GLENDALE, Arizona — This battle for NHL basement supremacy wasn’t quite the stuff of dreams, though some Kraken players were afforded coveted chances that should define this final quarter of the season.
One such player, newcomer Daniel Sprong, got to show off his cannon slap shot on an opening period power play, then later deployed a pinpoint wrister that tied the score in the second period. Not long after, defenseman Carson Soucy added his second goal of the night to help lift his team to a 4-2 win over the Arizona Coyotes and out of a three-way tie for last place overall.
Morgan Geekie added some insurance with 7:22 to go, taking a nice cross-ice feed from Jared McCann after a faked shot and firing it into an open net.
Tuesday night’s showdown in front of 11,670 at the Gila River Arena began with the Kraken, Arizona and Montreal all tied for the league’s fewest points total of 44. It also came on the heels of the previous day’s trade deadline that saw six Kraken regulars moved in a half-dozen deals, meaning their final 19 games will take on a somewhat different look than the opening 63.
Kraken coach Dave Hakstol has said he’ll be testing and challenging players in various roles to see how they respond. Hakstol added that some players limited in prior playing time will be given chances to show what they’ve got and need to take advantage.
Two immediate beneficiaries were defensemen Haydn Fleury and Will Borgen, who started on the night’s third blue line pairing after spending much of the season in the press box when Mark Giordano and Jeremy Lauzon were still around. Fleury took a cross-checking penalty in the second period that enabled Coyotes winger Nick Schmaltz to one-time a Clayton Keller pass from the high slot on the power play for the game’s opening goal.
But just 17 seconds later, it would be Soucy tying the score with a seeing-eye wrist shot that found its way past Coyotes goalie Karel Vejmelka top-shelf. The Kraken didn’t have much time to celebrate as just 44 seconds after that, Nick Ritchie got in alone behind Fleury and scored on Philipp Grubauer.

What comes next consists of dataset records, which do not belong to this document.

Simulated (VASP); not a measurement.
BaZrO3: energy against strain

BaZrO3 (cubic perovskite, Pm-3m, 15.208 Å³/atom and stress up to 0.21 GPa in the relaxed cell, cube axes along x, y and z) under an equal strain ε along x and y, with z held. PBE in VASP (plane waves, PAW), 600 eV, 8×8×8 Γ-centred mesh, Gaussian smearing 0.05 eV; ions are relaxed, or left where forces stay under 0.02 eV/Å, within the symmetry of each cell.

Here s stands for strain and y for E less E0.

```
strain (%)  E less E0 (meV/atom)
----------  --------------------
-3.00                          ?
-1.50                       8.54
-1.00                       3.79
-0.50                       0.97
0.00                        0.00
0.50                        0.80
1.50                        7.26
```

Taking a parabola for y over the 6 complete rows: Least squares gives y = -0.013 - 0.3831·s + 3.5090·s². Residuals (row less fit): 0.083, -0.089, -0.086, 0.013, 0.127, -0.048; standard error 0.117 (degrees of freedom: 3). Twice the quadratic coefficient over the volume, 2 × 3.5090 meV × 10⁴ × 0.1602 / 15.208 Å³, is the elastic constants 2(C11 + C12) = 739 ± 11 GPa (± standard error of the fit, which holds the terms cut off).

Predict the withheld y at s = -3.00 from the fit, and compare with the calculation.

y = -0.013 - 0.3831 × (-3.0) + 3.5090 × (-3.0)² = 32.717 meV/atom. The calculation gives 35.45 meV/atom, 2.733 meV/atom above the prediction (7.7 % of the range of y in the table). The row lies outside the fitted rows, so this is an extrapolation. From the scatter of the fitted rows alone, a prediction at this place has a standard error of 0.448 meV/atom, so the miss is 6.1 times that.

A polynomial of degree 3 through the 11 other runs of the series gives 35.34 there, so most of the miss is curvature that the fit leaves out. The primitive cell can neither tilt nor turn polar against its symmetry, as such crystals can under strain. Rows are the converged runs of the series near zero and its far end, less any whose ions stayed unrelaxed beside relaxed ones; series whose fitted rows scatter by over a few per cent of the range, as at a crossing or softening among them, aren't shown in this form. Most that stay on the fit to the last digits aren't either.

The three goals in 1:02 had the Kraken trailing 2-1 in another game in which they’d dominated early — outshooting the Coyotes 15-8 in the opening period — while failing to fully capitalize. Arizona had twice beaten the Kraken in prior meetings and this game appeared headed in a similar direction until Sprong netted the equalizer at the 13:39 mark of the middle frame.
Sprong had talked about his powerful shot in a media conference call immediately after Monday’s trade that sent him from the Washington Capitals to the Kraken along with a fourth-round pick in 2022 and a sixth-rounder in 2023 in exchange for Marcus Johansson. The Kraken wasted no time in getting Sprong regular turns on the power play’s second unit, hoping to jumpstart a player who’d struggled to capitalize on scoring opportunities with the Capitals much of this season.
His opening period one-timer from the left point had forced Vejmelka into a last-second kick save. Then, Sprong didn’t miss in the second period when afforded a chance from the left circle, hoisting a wrist shot past Vejmelka to tie it 2-2.
Soucy is another player who had fallen victim earlier on this season to the numbers-game in a talented blue line corps. But his second multi-goal game this season now gives him a career-high nine in 47 games.
His eventual game winner came fewer than three minutes after Sprong’s equalizer, taking a pass in the left circle and wristing the puck home.